As I’ve said, private citizens can do something besides throw their hands up in frustration. Whether motivated by compassion or by irritation with the spread of homeless encampments, I suggested they donate to or volunteer at one of the many nonprofits that assist people on a daily basis and often, quite literally, save lives.
One thing people can do, Garcetti said, is stand up for proposals like Councilman Mike Bonin’s pitch to provide housing, storage and bathrooms in Venice.
“They can say yes,” Garcetti said, when some neighbors are saying no.
Garcetti has initiated what he’s calling the Welcome Home Project, trying to recruit 100 Angelenos to host donation parties and collect household supplies for homeless people who will soon be moving indoors. For more information, check the project’s website.
After my May 11 column, I had lots of emails from readers who wanted more information about how they can get involved with a nonprofit. I recommended Lamp Community and Ocean Park Community Center, PATH, Step Up and Housing Works, and in Orange County there’s South County Outreach.
Most of those websites list information on how to donate and what kind of volunteers are needed. Hope Gardens, for instance, is looking for help with child care, gardening and meal service. The Downtown Women’s Center needs volunteers to prepare hygiene kits and sort donations. And this is just a partial list; email me if you want more suggestions.
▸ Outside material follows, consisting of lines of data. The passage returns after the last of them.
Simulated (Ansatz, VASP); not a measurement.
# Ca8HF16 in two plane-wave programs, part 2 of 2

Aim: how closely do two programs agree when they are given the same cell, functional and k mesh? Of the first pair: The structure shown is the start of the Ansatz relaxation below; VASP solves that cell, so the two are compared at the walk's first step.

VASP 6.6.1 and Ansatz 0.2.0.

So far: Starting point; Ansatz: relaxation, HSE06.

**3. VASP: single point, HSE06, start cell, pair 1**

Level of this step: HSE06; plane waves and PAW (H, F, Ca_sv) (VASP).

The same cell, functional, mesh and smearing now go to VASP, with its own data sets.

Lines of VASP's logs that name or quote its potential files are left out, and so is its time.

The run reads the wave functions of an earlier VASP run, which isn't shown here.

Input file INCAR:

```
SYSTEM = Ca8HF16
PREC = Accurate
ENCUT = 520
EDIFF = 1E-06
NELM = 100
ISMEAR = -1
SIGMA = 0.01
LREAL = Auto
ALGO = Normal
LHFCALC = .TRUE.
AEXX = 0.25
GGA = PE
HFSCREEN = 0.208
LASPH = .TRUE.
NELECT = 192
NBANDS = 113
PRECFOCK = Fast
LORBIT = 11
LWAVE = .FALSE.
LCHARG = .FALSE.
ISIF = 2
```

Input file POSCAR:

A lot of these organizations are thrilled to have visits from musicians and artists, and I haven’t met many volunteers, of any kind, who didn’t feel enriched by the experience or inspired by the stories of those struggling to survive bad breaks and hard times.
The day I visited the Center at Blessed Sacrament with Garcetti, I bumped into Kerry Morrison, who’s been in the middle of multiple efforts to assist the homeless in Hollywood, with special focus on those who are severely mentally ill. She’s also on the board of the center, and said volunteers have initiated meditation, yoga and arts programs.
“People will come in and say they want to run a current events club, or a book club, and here’s the key thing: It’s one thing to go down and feed people on Thanksgiving Day, and wait until the next year to do it again,” Morrison said.
“The hard part is being there for a person over a sustained level of time. To say, ‘I’m going to come and play checkers with you every Tuesday at 11,’ and to be there the next Tuesday and the next. That is powerful, and it’s part of a relationship and creating consistency in someone’s life who has no consistency.”
The center’s website says volunteer event planners would be more than welcome. The center could also use a hand from hair stylists, plumbers, photographers, accountants, mechanics, dentists and doctors.
I’m sure that Brian Rabon, who invited the mayor to the grand reopening May 31st from 9-11:30 a.m. (6636 Selma Ave., next to the Hollywood YMCA), would welcome one and all. The remodeling was funded in part with an assist from City Councilman Mitch O’Farrell.
Garcetti, by the way, volunteered his services in a pinch Wednesday. A homeless woman named Natalia told him her phone was on the fritz.
“Tech support,” he said, monkeying with the innards to fix the problem.
Natalia sang him a song and talked to the mayor about being homeless.
By week’s end, the mayor’s staff had found her a place to stay.